In the meantime, I'm really looking forward to getting the new porn filter online.


1) Reduce size. The fastest way to remove high frequencies and detail is to shrink the image. In this case, shrink it to 9x8 so that there are 72 total pixels...
2) Reduce color. Convert the image to a grayscale picture.
? Because it seems to me it'd be quicker to reduce the size of a grayscale, so if dropping to grayscale in the large photo isn't all that expensive timewise and if the accuracy is similar, you might reverse the order of these two.
I'm not an image analysis expert, of course.
In fact, you can do the scaling and grayscale conversion in the same step if you want. (Great for systems that are memory restrictive.)
As far as speed goes... Interesting question. Gotta go benchmark it!
Update: Just checked. My existing code does grayscale first and scaling second. Swapping the order does run slower because there is 3x scaling for RGB images. However, the speed difference isn't noticed until you hit really large images. I'll update the blog entry to reflect the optimal order of events.
I wonder if we could see the code anywhere?
I have a question, if the perceptual hashing could also be used for text/plagiarism detection. If yes, I will try it. If no, what could be the algorithm for that?
Looking forward to receive an answer to my question.
Student
pHash's DCT is really just an (8x32) (32x32) (32x8) matrix multiplication chain, a median step, and 64 comparisons, which is very fast to compute (it could probably be reduced to all 8x8 matrices too without significantly affecting the output).
On your 150k test image set, it should take about 27 seconds, a negligible amount of time compared to the 3.75 hours it took to scale the images. I suspect something is terribly sub-optimal about your implementation if it's 430 times slower than my Python one!
I use pHash to cross-match about 2000 frames of "dirty" video (possibly subtitled, downscaled, with compression artifacts) against 300k-1m frames of clean HD video. I pHash every frame of both halves (which takes about an hour or two in total - mostly the H) and store the hashes - this is a very small and simple bit of code.
Then I compare every one of the 2000 frames against every one of the 300k-1m frames (over a billion comparisons) and look for runs of frames with similar hashes (by counting the number of bits that differ and comparing it with two thresholds). This takes a few minutes with some optimized Python + Cython code.

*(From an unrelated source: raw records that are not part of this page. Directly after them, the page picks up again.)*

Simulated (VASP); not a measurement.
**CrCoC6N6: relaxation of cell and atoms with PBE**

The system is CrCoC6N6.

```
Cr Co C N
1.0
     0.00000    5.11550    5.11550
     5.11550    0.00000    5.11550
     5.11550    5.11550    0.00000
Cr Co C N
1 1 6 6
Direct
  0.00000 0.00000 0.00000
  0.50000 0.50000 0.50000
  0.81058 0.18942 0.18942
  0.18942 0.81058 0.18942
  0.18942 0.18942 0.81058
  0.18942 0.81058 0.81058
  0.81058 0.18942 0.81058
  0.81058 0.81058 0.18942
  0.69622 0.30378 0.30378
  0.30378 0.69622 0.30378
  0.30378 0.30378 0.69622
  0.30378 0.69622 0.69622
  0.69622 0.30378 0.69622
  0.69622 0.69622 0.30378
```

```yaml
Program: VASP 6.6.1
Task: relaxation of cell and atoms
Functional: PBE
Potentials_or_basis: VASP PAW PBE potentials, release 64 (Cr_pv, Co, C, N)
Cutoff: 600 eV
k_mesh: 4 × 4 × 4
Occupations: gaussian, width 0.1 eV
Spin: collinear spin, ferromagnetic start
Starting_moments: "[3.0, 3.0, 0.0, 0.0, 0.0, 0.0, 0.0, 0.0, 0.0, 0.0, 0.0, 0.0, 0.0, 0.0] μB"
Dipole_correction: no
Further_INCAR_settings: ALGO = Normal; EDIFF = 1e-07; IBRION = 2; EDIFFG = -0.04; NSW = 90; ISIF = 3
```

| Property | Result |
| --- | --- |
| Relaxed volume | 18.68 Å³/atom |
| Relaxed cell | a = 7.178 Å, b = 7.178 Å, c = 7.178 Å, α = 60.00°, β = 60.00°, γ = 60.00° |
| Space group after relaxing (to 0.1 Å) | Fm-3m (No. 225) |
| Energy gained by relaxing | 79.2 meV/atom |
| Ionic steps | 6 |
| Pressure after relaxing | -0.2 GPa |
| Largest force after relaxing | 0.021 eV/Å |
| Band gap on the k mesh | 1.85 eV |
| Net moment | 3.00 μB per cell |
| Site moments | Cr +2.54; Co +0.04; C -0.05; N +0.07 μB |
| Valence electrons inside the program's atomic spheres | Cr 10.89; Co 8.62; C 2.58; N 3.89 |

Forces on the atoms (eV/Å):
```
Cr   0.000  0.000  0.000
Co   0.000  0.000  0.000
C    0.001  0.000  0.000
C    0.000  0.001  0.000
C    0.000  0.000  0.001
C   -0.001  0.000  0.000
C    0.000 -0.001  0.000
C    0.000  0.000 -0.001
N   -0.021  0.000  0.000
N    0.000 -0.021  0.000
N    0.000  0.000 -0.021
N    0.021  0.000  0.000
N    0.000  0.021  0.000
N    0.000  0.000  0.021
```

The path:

If you're interested, the video hashing script is here:
http://www.marcansoft.com/paste/czgaGc7a.txt
I had to triple-check my code. I'm using a very efficient DCT implementation. (All constants precomputed once. Just a set of double loops for multiplication and summation. And I only compute the constants once regardless of the number of pictures being hashed.)
I think the Python code you're using might be taking advantage of MMX, SSE, SSE2, FPGA, or other hardware optimizations. My code doesn't use this (yet). With SIMD operations, the double loops could be reduced to a single loop. And with SSE2 or FPGA, it might even be no loops if the matrix is small enough to completely fit into the SIMD registers. This would easily become a 200%-400% speed improvement for the forward-DCT operation.
Am I misunderstanding the way you ran your benchmark? I'm considering the time it takes to hash 150k images. Obviously if you are re-hashing the entire haystack for every needle and reporting the total time for all needles then that's a factor that I'm not taking into account (you didn't specify how many needles you were searching for).
I just changed the Python code to implement matrix multiplication naively in python, and also perform the median by sorting and taking the middle element, removing numpy (due to the way Python floats work, this also means it is now using slower double-precision floats instead of single-precision floats; no way around that unless I switch to ints, which I could...). It is, of course, much slower, but still benchmarks at 677.69 hashes per second, or a total time of 221 seconds (3.6 minutes) for the 150k-image test set. Keep in mind that this is pure Python code now running inside the Python VM, with tons of overhead. A pure C implementation without using SIMD would be much faster.
The FastDCT computes all of the expensive math upfront and than uses matrix multiplication to compute the DCT, making it extremely quick to run.
My c# FastDCT implementation was able to compute 3000 hashes in 800ms, (so roughly 40 seconds on your image set), where as the standard method was so slow I couldn't even finish it once!
Anyway, thanks again for the great algorithm! It's helped me immensely!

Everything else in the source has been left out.